Tunic was born of spite in 2012– formed after founder David Schellenberg was told he “wasn’t good enough” for another band leading to a subsequent decision to follow his own path. From there, Tunic sought out a sound inspired by the melodic approaches of Quicksand and Superchunk, venom and heartache in Converge and controlled chaos behind Botch. Since their 2016 debut 7”, Tunic have criss-crossed the globe relentlessly, zigging and zagging as part of more than a dozen jaunts in North America and Europe while logging shows with a varied lot like Ken Mode, Single Mothers and even Hank Wood and the Hammerheads. Tunic’s touring bloodlust eventually caught the attention of Toronto-based Artoffact Records, who signed the band immediately upon hearing the band’s intense demos.

TUNIC by Adam Kelly
TUNIC by Adam Kelly

The “Exhaling” single serves as a taste of demolition before the full length hits in 2021. This new song, and the legion of firepower on the band’s previous works, serve as fair warning of the brutality that awaits.
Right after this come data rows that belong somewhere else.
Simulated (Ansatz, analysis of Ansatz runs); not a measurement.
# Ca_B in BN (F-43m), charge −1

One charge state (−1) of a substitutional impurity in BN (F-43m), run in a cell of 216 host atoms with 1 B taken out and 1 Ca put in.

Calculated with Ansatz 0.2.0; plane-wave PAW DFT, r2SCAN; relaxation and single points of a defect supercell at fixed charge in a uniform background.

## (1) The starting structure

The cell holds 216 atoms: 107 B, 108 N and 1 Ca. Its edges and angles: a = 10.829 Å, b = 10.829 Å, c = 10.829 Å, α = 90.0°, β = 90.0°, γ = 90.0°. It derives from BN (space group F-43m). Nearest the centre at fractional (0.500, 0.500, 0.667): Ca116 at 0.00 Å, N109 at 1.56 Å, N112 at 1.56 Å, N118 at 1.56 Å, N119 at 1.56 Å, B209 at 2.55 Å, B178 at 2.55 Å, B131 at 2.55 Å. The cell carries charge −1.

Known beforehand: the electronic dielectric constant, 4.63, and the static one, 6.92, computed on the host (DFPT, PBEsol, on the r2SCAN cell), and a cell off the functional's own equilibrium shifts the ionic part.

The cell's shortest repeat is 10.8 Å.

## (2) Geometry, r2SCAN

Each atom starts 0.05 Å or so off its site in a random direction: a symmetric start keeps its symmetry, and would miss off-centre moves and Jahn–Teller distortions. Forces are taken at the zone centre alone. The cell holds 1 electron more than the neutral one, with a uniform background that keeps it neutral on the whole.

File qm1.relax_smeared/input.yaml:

On Thursday, March 12 2020, we flew from Winnipeg to New York City for a couple shows at a festival. However, we woke up the next morning to everyone we knew cancelling tours and shows and knew that we had to do the same. We caught a flight back home that evening and were part of the first batch of people who had to quarantine. In the first week of quarantine I used that time to tie up all the loose ends of cancelling a month long tour and shutting down my business. The second week of quarantine was when I got introduced to the fine folks at Artoffact Records and after some video calls, emails and good conversations we decided it was a good fit and signed a deal. 2021 will see us release not one, but two releases that we can’t wait to share with y’all.

Here are 9 albums that influenced TUNIC’s upcoming release ‘Exhaling’:

1. The Coneheads

L.P. 1 or 14 Year Old High School PC-Fascist Hype Lords Rip Off Devo for the Sake of Extorting $$$ from Helpless Impressionable Midwestern Internet Peoplepunks L.P.

This record is perfect. Short, catchy, incredible tongue in cheek lyrics and 100% unique. As soon as I heard it I was hooked. Sounds like Devo was more punk and on speed. Our song Exhaling was me trying to write a Coneheads song and it came out rather different.

2. Converge – Jane Doe

Not much to say about this record that hasn’t been said already. It’s 19 years old and is still regarded as the best metalcore album of all time. The dynamics are incredible and powerful and changed the game forever. People are still trying to recreate this record and it’s had a massive influence on how I look at dynamics, vocal delivery and songwriting.

3. Condominium – Barricade 7”

Art-damaged hardcore out of Minneapolis. To put it simply the intro of “Barricade” changed me, it’s incredibly sinister and mixed with Matt’s deep gruff vocals it sets such an undeniable mood. The constant feedback and overall dissonance has left a massive impression on my songwriting. This is without a doubt my all time favourite band.

4. Animal Lover – Guilt

Another Minneapolis trio, Animal Lover is a perfect example of three individuals mixing their personalities to create some of the best noise rock of all time. Plus they are the nicest and most humble people on the planet and deserve way more recognition for this incredible record and their discography as a whole. RIP.

5. Fugazi – Repeater

Another classic. Incredible songwriting, extremely dynamic, great lyrics, unbeatable catchy hooks and DIY gods. The influence of this album is rather apparent on some tracks of “Exhaling,” especially on our track “Invalid” I feel.

7. Björk – Post

A bit of an outlier on this list, but this record is amazing, truly a beautiful piece of work and Björk’s melodies and emotion in this record are one of a kind. I always reference Björk’s melodies and emotion when I’m writing vocals and lyrics for any song. I listened to ‘Hyperballad’ every night before going on stage on our first European tour just to put me in the right headspace.

8. Spray Paint – Feel the Clamps

Years ago when we were touring across the US and Canada we had three friends all in different cities put on this record for us and say “Y’all like Spray Paint right?” And it was the first first time we had ever heard of them. So I decided to check it out and now I own their entire discography. Experimental atonal-noisy-kraut-like post-punk.

9. DJ Shadow – Endtroducing…..

DJ Shadow composes some incredibly moody pieces on this record and he does it all by sampling and layering. I often think about songwriting as layering. We only have 3 instruments and 1 voice, and everything needs to overlap just right to make it work. This record is a perfect example of layering to create the best songs possible.

10. Slint – Spiderland

This album falls into the same category as Jane Doe and Repeater. It’s an undeniable classic. A grounding breaking noisy post-rock record and really the first of it’s kind. The guitar tones are razor sharp and have influenced my guitar tone for so long and really showed me how to set a heavy vibe without being too heavy and how best to use dynamics in your songs.